Better Goals = Better Ball Player.

On our first practice I had our players take home a sheet of paper with our Yearly Theme on it and a space to write down some goals for the season.

I knew that we’d be creating a 2nd draft of these goals.  But we wanted them to start with their simple top-of-mind desires.  Don’t complicate it at first.

During our second practice I went over the SMART goal framework.  I told them I’d provide a written recap of that info so they could use it to improve their initial goals.  So here’s the recap…
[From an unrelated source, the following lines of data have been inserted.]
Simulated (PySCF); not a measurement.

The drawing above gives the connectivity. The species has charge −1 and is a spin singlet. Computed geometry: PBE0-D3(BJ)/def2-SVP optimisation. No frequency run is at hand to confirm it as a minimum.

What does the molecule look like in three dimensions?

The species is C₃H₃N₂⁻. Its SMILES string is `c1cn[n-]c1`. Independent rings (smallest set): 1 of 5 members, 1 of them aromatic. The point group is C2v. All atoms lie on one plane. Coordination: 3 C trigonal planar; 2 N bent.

  1. Write your goals down. Research has repeatedly shown that the simple act of actually writing down your goals significantly improves your chances of meeting them.  Even if you never develop an action plan, it’s still better to actually write them down.  But we’re going to also plan some action.
  2. Make the “SMART.”  This acronym has a few variations, but I use Michael Hyatt’s.  Goals should meet these 5 criteria:
    • Specific: Your goals must define exactly what you want.  Be simple but direct.  Avoid being vague.  Here’s an example:
      Bad: Have a better attitude.

      Good: Display positive body language, especially after failure (striking out, issuing a walk, etc).
    • Measurable: If possible, try to quantify the result of your goal.  That way you’ll actually know if you hit it!  You can’t manage what you can’t measure!
      Bad: Be a better hitter
      Good: Hit .350+ for the season.
    • Actionable: Every goal should start with an action verb (e.g., “hit,” “run,” “throw,” “eliminate,” “finish,” etc.) rather than a to-be verb (e.g., “am,” “be,” “have,” etc.)
      Bad: Be a better pitcher
      Good: Throw a first pitch strike (per batter) 70%+ of the time.
    • Realistic: Great goals should stretch you.  Absolutely dream big.  It should be a challenge.  It should cause you to get uncomfortable.  BUT…it should also be attainable with hard work.
      Bad: Hit 20 bombs (in 30 games ?)
      Good: Hit my first over-the-fence home run (ever).
    • Time-bound: Goals need deadlines. A goal without a date is just a dream. Make sure that every goal ends with a by when date.
      Bad: Throw 60 mph.
      Good: Throw 60 mph by June 15th, 2019.
  3. Keep goals few in number.  Focus.  Those with a long list of goals never succeed.  It’s far better to choose a few goals at a time.  Even one goal at a time allows you to have laser focus and gazelle intensity on just one thing.  This significantly increases your odds of succeeding.
  4. Review them frequently.  Actually ready your goals often.  Everyday helps but at least once per week.  Ask yourself what the next action step you could take to get closer.  Then go do it.  Rinse and repeat as often as you can.

So does all of this really work?

If you stick with it, yes.

And here’s the best part, it’s PROGRESS that’s the magic.  Research shows repeatedly that happiness doesn’t come from the destination, but the journey.  Making progress towards meaningful goals is what causes satisfaction and happiness.